The titular gardener functions as a symbol of Christ, as well as the Christian message of redemption. Helen Turrell meets the gardener in a war cemetery, where she has come to visit the grave of her son, Michael, who has died in World War I. As the story explains, Michael is really Helen’s illegitimate son, but she raised him as her “nephew” for the sake of propriety. Helen meets this man, who she assumes to be the gardener, in the cemetery while she is lost among the graves. His compassion and instant understanding of her secret (even though she carefully and specifically introduces herself to him as Michael’s aunt) symbolize Christ’s forgiveness as part of the Christian message. This man tells Helen that he will “show her where her son lies,” swiftly unearthing her secret and freeing her of the burden of having to pretend to be the boy’s aunt. The gardener’s words also symbolize eternal life after death and the reunion of separated loved ones through the promise of Heaven.
The fact that the man is described as a gardener is also symbolic of Mary Magdalene’s meeting with Christ in the biblical story of Christ’s Resurrection in the Book of John. While looking for Christ’s body outside the tomb in which he has been buried, Mary Magdalene meets a man whom she thinks is the gardener, but is really the resurrected Jesus. She asks the man to help her find Christ’s body, just as Helen asks the gardener in the cemetery to help her find Michael’s grave. The idea of the man being a gardener in Kipling’s story is also symbolic of Christ caring for human souls just as the gardener in the story is tending to the “young plants” in the graveyard. Christ’s compassion towards Helen, despite his knowledge of her secret, demonstrates the potential for forgiveness in the Christian message and the image of the “young plants” suggest rejuvenation, or new life after death, after World War I.
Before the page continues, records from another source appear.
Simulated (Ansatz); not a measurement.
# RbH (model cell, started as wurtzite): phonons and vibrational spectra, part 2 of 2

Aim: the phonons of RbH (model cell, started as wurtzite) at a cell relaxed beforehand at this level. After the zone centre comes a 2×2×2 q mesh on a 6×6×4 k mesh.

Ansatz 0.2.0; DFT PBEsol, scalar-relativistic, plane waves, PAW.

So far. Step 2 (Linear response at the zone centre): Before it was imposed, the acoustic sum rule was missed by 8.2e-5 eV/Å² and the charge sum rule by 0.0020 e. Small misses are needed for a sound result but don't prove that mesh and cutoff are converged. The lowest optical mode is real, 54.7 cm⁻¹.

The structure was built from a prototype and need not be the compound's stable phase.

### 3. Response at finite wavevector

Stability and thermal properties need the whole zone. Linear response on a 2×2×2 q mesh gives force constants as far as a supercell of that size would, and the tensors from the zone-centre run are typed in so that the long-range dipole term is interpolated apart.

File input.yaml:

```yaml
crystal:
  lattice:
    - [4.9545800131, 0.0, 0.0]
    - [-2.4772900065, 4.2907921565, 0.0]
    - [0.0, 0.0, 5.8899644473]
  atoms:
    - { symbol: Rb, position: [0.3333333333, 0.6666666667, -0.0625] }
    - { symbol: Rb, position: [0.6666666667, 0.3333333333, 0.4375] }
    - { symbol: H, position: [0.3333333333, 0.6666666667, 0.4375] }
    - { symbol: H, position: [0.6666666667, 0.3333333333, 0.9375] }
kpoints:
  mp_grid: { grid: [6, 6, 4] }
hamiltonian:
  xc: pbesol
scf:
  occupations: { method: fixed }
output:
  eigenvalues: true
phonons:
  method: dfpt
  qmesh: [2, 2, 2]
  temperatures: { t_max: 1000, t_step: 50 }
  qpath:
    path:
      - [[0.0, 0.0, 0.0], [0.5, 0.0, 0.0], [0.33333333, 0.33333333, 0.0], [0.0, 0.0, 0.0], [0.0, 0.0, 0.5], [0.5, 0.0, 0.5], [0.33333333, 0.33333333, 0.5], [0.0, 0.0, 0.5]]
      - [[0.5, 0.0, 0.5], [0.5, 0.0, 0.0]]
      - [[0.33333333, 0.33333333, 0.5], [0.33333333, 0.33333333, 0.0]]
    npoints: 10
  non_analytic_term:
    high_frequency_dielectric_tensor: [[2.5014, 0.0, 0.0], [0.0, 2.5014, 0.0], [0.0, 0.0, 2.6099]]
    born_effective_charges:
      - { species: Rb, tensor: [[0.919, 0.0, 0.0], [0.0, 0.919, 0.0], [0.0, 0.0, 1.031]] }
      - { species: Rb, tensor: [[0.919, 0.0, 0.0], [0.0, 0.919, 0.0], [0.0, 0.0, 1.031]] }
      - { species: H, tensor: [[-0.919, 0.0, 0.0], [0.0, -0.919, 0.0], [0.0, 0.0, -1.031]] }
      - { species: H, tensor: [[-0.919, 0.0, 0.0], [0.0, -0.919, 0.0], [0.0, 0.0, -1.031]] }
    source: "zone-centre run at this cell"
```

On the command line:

The Gardener Quotes in The Gardener
Helen, presently, found herself pulling down the house-blinds one after another with great care, and saying earnestly to each one: “Missing always means dead.” Then she took her place in the dreary procession that was impelled to go through a series of unprofitable emotions. The Rector, of course, preached hope and prophesized word, very soon, from a prison camp. Several friends too, told her perfectly truthful tales, but always about other women, to whom, after months and months of silence, their missing had been miraculously restored.
“Lieutenant Michael Turrell—my nephew,” said Helen slowly and word for word, as she had many thousands of times in her life. The man lifted his eyes and looked at her with infinite compassion before he turned from the fresh-sown toward the naked black crosses. “Come with me,” he said, “and I will show you where your son lies.”